SFAS 157: Market Prices Too Low? Just Ignore Them!
posted on
Mar 31, 2008 07:24PM
Hi all,
I totally missed this over the weekend. Got this off a poster on the ECU board. Un-real.
Deno
Monday, March 31, 2008 | 11:52 AM
SFAS 157: Market Prices Too Low? Just Ignore Them!
Here's a honey of an idea that almost slipped by unnoticed last week. Thankfully, the NYT's sharp eyed business columnist, Floyd Norris, caught it.
An SEC opinion letter advising companies how to deal with their Level 3 assets made a rather curious suggestion. They advised that if the prices of mark-to-model crappy paper are underwater, well then, declare it the result of forced liquidation -- and then you can simply ignore them.

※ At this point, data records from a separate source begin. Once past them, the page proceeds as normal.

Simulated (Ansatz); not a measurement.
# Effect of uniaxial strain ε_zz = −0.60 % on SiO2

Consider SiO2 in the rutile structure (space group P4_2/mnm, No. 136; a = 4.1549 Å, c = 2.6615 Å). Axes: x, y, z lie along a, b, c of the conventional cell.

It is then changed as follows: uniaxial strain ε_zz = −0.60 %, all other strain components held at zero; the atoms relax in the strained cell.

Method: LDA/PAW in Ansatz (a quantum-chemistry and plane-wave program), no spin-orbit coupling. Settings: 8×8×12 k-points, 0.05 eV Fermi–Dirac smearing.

It truly boggles the mind.
Would someone please explain to me how providing an official mechanism for allowing companies to ignore market values of the bad investments they made help investors? Instead of working towards transparency, the SEC is providing a mechanism to allow banks to hide losses from their shareholders. This is nothing short of an invitation to commit fraud.
Here's the offending passage:
“Under SFAS 157, it is appropriate for you to consider actual market prices, or observable inputs, even when the market is less liquid than historical market volumes, unless those prices are the result of a forced liquidation or distress sale. Only when actual market prices, or relevant observable inputs, are not available is it appropriate for you to use unobservable inputs which reflect your assumptions of what market participants would use in pricing the asset or liability.” (emphasis added)
Norris suggests this is an invitation for banks having two sets of books. One for Bank disclosures for shareholders: Ignore these paper losses, the prices are only due to a forced liquidation -- and another for Margin calls: Hey! You are underwater by XX% in this; send in more money! Apparently, the SEC believes prices are irrelevant, except when it comes to margin calls.
Stop and think about this for a moment: Every margin call is essentially a forced sale. Consider the alphabet soup of highly leveraged derivatives out there, where many of the most recent trades have occurred because some hedgie has blown up. What might the unintended consequences of this rule actually be?
Today is the last day of the quarter. There is often window dressing to the upside the last few days before a Q's end to make the fund's performance look better. Imagine if there was an incentive to make a huge category of derivatives' last trade appear to be the result of a margin call? We would have this enormous window dressing down -- so as to not have to come up with a legitimate value for tier 3 junk.
This is a directive to banks to make the situation much, much worse. They can clean up their own books by forcing liquidations elsewhere. Un-fricking-believable.